As you wrote (that's called the partial derivative in x)
d/dx(1/R^2) = -(d/dx(R^2))/R^4 that is -2x/R^4.

Can't you see that if (x,y,z) is a point of your sphere (you supposed center is {0,0,0} ) then the normal is parallel to {x,y,z}. Damn the normal to a point of the sphere is parallel to the radius that joins the center to the point ! lol

Gradient(1/R^2) = -2/R^4 * {x,y,z } that is -2/R^3 * N where N is the normal.

and this -2/R^3 represents a kind of inverse volume related to the "curve" at the point.

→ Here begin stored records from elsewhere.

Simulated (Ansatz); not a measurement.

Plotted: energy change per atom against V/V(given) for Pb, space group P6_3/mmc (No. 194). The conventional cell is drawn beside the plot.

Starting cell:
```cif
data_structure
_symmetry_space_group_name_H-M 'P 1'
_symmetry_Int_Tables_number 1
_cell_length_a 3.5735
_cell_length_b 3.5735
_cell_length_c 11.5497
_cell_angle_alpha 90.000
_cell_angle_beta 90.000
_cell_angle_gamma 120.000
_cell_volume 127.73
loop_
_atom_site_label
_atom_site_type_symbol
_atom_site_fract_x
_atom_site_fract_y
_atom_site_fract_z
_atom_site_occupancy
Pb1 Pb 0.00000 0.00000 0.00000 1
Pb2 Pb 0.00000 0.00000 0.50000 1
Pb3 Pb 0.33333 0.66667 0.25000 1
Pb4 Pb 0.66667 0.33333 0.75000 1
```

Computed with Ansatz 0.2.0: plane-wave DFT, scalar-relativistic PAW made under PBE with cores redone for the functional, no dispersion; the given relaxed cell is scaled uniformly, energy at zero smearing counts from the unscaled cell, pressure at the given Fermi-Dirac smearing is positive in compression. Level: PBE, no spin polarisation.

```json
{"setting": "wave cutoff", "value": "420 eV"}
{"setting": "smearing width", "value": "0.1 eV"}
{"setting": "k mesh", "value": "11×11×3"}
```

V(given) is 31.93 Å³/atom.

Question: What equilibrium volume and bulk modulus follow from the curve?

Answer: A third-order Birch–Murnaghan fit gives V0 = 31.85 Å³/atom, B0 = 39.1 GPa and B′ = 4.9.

Now your implicit surface looks like : k1*f(d1) + k2*f(d2) + ... + kn*f(dn) = k0

f(d) being 1/d^2 and d1, d2, ...., dn being the respective distances of the ball centers to the point {x,y,z} : di^2 = (x-xi)^2 + (y-yi)^2 + (z-zi)^2

So you just have to sum the gradients for each ball and you'll get the gradient of your metaball since derivation is a linear application. ( (u+v)'=u'+v' )

Just normalize and change sign. There is no real problem I can see.

[edited by - Charles B on July 11, 2003 7:31:13 PM]